Iris Gentry is back home after a long tour in Iraq. Suffering from PTSD and with a new kid on the way, he turns to moonshining in order to support his family. This practice is still profitable in his county, due to that fact that it’s the one remaining hold-out from prohibition days.
But things never end up as easy as they seem, and dark consequences from his days in combat come back to haunt him in the form of paranormal monsters.
Shawn Aldridge (W), Scott Godlewski (A) • DC/Vertigo, $3.99
– Tyler Chin-Tanner
A re-imagining of the Doug Moench and Mike Ploog 1970s fantasy series, the recent Jason Aaron/Mike Del Mundo Weirdworld offering was one of the surprise packages of the sprawling (and seemingly never-ending) Secret Wars event. Its mix of obscure characters, long-forgotten continuity, and enticingly twisting visuals ensured that the tale of wandering warrior Arkon’s quest to rediscover his lost homeworld via the hostile and often nonsensical landscape of Weirdworld was possibly the most creatively distinctive segment of the crossover.

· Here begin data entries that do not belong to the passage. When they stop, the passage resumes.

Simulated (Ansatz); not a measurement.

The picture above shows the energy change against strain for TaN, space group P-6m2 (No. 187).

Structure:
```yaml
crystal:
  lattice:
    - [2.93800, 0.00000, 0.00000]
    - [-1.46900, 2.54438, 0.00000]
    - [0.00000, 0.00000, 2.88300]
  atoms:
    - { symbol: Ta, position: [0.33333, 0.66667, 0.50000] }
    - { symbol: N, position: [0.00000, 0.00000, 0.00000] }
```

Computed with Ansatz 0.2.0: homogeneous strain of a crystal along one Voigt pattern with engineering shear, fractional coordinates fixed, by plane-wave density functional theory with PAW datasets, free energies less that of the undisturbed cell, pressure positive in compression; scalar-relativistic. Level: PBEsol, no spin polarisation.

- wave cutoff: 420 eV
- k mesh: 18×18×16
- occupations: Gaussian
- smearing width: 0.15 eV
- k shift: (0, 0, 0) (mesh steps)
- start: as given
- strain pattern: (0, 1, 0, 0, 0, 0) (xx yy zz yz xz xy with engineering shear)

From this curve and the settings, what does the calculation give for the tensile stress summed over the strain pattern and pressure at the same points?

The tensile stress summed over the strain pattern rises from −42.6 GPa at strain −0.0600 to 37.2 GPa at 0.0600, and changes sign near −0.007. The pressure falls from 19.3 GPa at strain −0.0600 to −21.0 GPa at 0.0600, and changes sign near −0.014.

Sam Humphries and Del Mundo returned to this eerie domain in the ongoing follow-up series, which centres on 16-year-old Earth girl Becca, the latest protagonist to be stranded in Weirdworld’s seemingly inescapable grasp. Swords and sorcery, barbarians and magic, and a number of familiar faces in unfamiliar roles converge in a book that has discarded the usual super-heroic trappings of the Marvel Universe. A distorted Oz meets the most sinister of Wonderlands in Weirdworld’s ever-entrancing pages.
Sam Humphries (W), Mike Del Mundo (A) • Marvel Comics, $3.99
– Andy Oliver
The Tipping Point
One of my favourite developments in comics over the last few years has been the renaissance of the comic book anthology. For a while there, comics anthologies were considered an unpopular, unprofitable publishing format, especially for mainstream publishers like Marvel and DC.
Over the past few years, crowdfunding has allowed creators and independent publishers a new avenue to produce high-quality, original anthologies featuring a stunning array of high-profile creators and visionary upstarts alike. This week sees the release of the latest entry into this ever-growing field of top-notch collections, in Humanoids Publishing’s Tipping Point.
Featuring a superb stable of award-wining international creators, each story in Tipping Point revolves around the central theme of exploring those singular moments when a “clear-cut split occurs…that tips us from one world into another, from one life to an entirely new one.”
This remarkable survey of global comics talent boasts some of the most respected names in western comics, manga, and bande desinees, including Paul Pope, Enki Bilal, John Cassaday, Naoki Urasawa, Taiyo Matsumoto, and Eddie Campbell.
Thought-provoking, well-crafted, and visually stunning, Tipping Point’s strong central premise and ultra-talented contributors offers comic book connoisseurs a robust, eclectic tome dedicated to exploring those little moments when life changes forever.
Various (W), Various (A) • Humanoids Publishing, $29.95.